A Physical Costa Surface 3/3: Building the structure

The fabrication of a tensile structure is a complex design process. How can the mathematical shape and the form found geometry derived in the first and second parts of the series be used as the basis for a sculpture? In this final post of the “Physical Costa Surface” series, the Costa Surface sculpture takes shape.

The dimensions of the sculpture are 1.5m of height and 2m of diameter. In order to build the sculptural installation, four steps are necessary: patterning the surface, designing the interaction between compressive and tensile elements, cutting the fabric and assembling the pieces.

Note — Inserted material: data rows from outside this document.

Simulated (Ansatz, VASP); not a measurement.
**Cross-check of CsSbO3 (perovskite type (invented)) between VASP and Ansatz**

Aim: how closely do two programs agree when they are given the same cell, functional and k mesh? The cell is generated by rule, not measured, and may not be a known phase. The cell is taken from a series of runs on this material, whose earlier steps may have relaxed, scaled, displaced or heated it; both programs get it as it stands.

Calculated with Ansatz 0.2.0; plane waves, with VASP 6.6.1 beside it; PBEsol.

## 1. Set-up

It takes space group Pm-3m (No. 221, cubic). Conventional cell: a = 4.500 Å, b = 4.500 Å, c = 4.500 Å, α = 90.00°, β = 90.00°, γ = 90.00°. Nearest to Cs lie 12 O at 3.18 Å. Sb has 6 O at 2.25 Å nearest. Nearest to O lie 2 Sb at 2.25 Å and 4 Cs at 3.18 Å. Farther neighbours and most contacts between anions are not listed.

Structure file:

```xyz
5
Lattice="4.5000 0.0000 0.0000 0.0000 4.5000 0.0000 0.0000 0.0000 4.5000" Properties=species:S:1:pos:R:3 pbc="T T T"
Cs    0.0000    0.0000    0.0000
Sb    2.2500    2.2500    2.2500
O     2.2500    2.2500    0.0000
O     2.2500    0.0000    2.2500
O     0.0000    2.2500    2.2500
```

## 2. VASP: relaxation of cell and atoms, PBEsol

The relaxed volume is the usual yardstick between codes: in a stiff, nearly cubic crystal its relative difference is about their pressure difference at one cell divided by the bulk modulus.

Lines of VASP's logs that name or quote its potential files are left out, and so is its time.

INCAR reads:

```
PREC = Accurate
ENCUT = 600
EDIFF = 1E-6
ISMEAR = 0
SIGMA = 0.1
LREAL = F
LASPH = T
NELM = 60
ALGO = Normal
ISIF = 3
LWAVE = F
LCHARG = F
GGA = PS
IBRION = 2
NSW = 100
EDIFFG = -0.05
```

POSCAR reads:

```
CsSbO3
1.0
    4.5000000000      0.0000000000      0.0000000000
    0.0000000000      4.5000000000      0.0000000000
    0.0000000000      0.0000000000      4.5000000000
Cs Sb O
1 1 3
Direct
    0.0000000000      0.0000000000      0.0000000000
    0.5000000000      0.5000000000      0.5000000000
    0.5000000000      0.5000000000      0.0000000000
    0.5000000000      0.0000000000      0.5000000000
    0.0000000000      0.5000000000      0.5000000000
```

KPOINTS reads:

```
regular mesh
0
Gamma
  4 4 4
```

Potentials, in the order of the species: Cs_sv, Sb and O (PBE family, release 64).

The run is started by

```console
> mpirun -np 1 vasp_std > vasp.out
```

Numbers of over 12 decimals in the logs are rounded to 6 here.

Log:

Thread direction in fabric – the warp direction is often prestressed during manufacturing

The first task to making this surface a physical reality is patterning. This operation is maybe the single most important in the design process. The success of the patterning will in part determine if the tensioned surface will wrinkle or not. Fabrics used in engineering projects have generally a high level of anisotropy with warp and weft directions of the weave determining the material properties. In loom manufacturing, the warp direction is generally pre-stressed while the weft is weaved. In our case we used a high quality nylon/spandex fabric presenting a four-way stretch (ideally equally stretchable in warp or weft). The fabric can accommodate large strains so the risk of wrinkling is minimized.

We performed the patterning on the initial mesh geometry of the form finding procedure (details can be found here). In this process three distinct patterns are produced. The figure below shows how the patterns are distributed over the surface. The patterns are shrunk to compensate for the pre-stress and large strains in the membrane.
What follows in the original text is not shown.